There are some uncomfortable truths in the Productivity Commission’s draft report: there are way too many super accounts; the cost of insurance has sometimes been paid at the expense of young and casually employed people building up balances in super; and there are some underperforming super funds. Most not-for-profit super funds are high-performing but a smattering are not. Most of the underperforming funds are in the retail sector.
As the superannuation industry, we need to be held to account by our members, government and the community. There is no place for super funds that underperform in the long term. Unnecessarily duplicated accounts should be consolidated.
Governments past and present also need to be held to account, particularly where they have been the brake on improving efficiency and consumer protections. There are plenty of examples of where this has happened.
With its ideologically driven disdain for the Fair Work Commission, the current government has stalled the default selection process for four years.
Despite calls from the Australian Institute of Superannuation Trustees and others to re-start the process, there was no attempt to implement increased consumer protections and accountability measures to remove underperforming funds from the default space. Parliament passed these measures back in 2013 and the government itself had told the Federal Court it intended to implement them. As a result of the government’s inaction, thousands of Australian workers have been allocated to funds that should not have retained their default status.
This isn’t the only area where successive governments have sat on their hands and ignored reforms that could truly make a difference in member outcomes.
The auto-consolidation of lost and inactive accounts was meant to start in January 2014. Following extensive discussions with the super industry, the government had announced in 2011 that members would have a streamlined process for consolidating accounts and avoiding paying unnecessary fees, including insurance premiums, on multiple accounts. Any accounts with less than $1000 were to be automatically consolidated into the current active account, unless the member opted out; however, the government stopped this plan before it even started.
Instead, it increased the number of lost accounts transferred to the Australian Taxation Office, where the savings in these accounts are counted as consolidated revenue until claimed. The Productivity Commission’s draft recommendations ignore these stalled reform mechanisms, and instead propose dismantling the system as we know it.
The report fails to put into context the success of the Australian superannuation system and the fact that, by world standards, we are starting from a very high base. The problems the commission identified are real but can be resolved without a sledge hammer.
The Productivity Commission also ignores Choice superannuation products, where the bulk of assets in pooled funds lie, and where underperformance is even more systemic. This is despite the commission finding that not-for-profit super funds systematically outperform for-profit super funds and feature overwhelmingly in the top-rated MySuper products, with default super posting (on average) investment returns almost 2 per cent a year higher than in Choice super.

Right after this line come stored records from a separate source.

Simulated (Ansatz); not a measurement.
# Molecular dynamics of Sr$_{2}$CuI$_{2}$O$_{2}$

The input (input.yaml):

In spite of this, the commission hasn’t made any draft recommendations that are directly about investment performance. There’s a weak recommendation that people being gouged by now-illegal, but sometimes grandfathered, trailing commissions should be told about them. A recommendation to ban all trailing commissions must surely be in order.
We do need to do more – much more – to ensure that we have the community’s trust but it’s a bit rich for the financial services minister to be scolding the super industry about these issues when the government should have worked with us to address these problems. Many of them could have been largely fixed years ago.
David Haynes is executive manager, policy and research at the Australian Institute of Superannuation Trustees.